First-time cruisers are warned here that there aren’t sufficient deck chairs to accommodate every passenger. An early arrival is the only way to make certain you situate you and your crew for optimal scenic ingestion.

Situating is key, as you’ll want to be on the sunny side of the boat, which hopefully is the non-exhaust side. As it turns out, not only is coal smelly, it’s filthy, and the coal ash on this ship ranges anywhere from being an amusing annoyance to being frustratingly gross. Though the ship’s smokestack rises an easy 50 feet in the air, the wind tends to whip the black dreck back down to the ship’s deck—at least it did on the day we were onboard.

We found that sitting on the starboard side meant having the wind in our faces, and thus being soot-free and enjoying the sun as well. After exploring the vessel to our satisfaction—a tour that commanded maybe eight minutes—we sat down at the railing and watched the lake pass by.

The water was surprisingly calm and remarkably blue. My daughter has learned from her research that the deepest water we crossed went down about 400 feet, and that for most of the way we were in about 200 feet of the clear stuff.

To my disappointment, there is only about an hour’s time during which land is not visible on either side of the lake. I had expected to spend more time looking at a 360-degree vista of fresh water, but that moment was fleeting.

I’m not sure what it is about sitting on deck watching the lake pass by, but it’s powerfully relaxing. The ever-present throb of the ship’s engine and the wave-like surf sounds off the hull combine to optimal effect, and with the sun bouncing off the waves, it was pretty sweet. Crossing paths with a couple of freighters out in the lake was a fun bonus.

Once you’re firmly ensconced in tranquility mode, the ride seems to come to an end too soon. Fortunately, the pageantry of an over-the-top Ludington police-boat escort into port is loads of fun to watch.

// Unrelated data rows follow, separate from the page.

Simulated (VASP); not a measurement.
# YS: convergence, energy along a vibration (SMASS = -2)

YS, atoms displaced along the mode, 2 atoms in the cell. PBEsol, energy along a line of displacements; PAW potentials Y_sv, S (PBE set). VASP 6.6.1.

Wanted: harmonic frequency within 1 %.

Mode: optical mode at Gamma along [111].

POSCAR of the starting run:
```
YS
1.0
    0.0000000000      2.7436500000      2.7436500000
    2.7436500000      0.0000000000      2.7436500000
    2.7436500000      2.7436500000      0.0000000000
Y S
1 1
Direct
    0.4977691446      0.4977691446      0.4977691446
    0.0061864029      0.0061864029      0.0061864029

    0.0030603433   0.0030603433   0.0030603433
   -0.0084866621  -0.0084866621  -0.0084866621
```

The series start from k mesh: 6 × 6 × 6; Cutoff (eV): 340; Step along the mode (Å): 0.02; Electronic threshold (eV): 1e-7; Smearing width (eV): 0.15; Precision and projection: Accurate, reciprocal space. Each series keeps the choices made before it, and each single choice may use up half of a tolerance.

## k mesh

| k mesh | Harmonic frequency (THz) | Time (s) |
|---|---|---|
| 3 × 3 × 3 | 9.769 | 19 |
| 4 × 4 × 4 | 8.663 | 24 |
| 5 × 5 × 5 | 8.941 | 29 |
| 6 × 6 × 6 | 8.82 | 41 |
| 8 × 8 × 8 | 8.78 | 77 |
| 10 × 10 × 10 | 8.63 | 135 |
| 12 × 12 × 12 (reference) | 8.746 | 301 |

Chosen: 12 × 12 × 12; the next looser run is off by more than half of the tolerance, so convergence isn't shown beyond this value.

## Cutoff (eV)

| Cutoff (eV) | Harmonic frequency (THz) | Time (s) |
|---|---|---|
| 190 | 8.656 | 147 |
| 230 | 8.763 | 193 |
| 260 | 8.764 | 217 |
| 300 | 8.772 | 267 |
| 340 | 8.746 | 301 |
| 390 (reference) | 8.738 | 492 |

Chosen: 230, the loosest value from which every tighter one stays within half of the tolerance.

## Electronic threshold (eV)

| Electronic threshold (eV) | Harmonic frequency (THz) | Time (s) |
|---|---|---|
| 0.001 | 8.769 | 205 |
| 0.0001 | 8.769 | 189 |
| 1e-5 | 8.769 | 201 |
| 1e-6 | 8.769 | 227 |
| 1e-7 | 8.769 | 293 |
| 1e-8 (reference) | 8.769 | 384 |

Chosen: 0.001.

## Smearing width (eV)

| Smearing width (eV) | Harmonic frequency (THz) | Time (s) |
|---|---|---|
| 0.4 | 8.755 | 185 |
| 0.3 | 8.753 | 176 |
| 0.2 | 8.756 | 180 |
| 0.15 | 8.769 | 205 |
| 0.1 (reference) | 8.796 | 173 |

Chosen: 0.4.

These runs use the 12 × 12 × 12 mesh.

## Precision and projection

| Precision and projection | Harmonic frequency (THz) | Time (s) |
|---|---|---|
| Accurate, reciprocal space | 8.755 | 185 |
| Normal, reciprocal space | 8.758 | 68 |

Even more fun, and truly amazing, is the precision maneuvering required to sync this iron hulk with its moor. The process, which takes no more than 10 minutes, seems akin to cross-stitching your name onto a pillow while wearing welding gloves.

The lake crossing is not cheap. We paid $74 for the truck, $74 for each adult, and $24 for the kid. Younger children and seniors get a break on the fares. But for that price, you get a view like no other.

Nutshell: The accommodations and food are terrible, but it really doesn’t matter. Eat before you leave and make a point of finding the perfect place to sit and take in the splendor of a giant lake. Why anyone would waste time playing bingo instead of watching the waves is beyond me. Oh, and bring your camera. The seagull swarm that follows the boat from shore makes for an excellent stop-action challenge.


In May of 2015 the SS Badger was cleared for continued operation by the EPA. Per an agency spokesman, Lake Michigan Carferry Services Inc., operator of the Badger, “Has taken all the steps necessary to permanently stop the discharge of coal ash into the lake.”

The SS Badger remains the only coal-fired ship operating on The Great Lakes.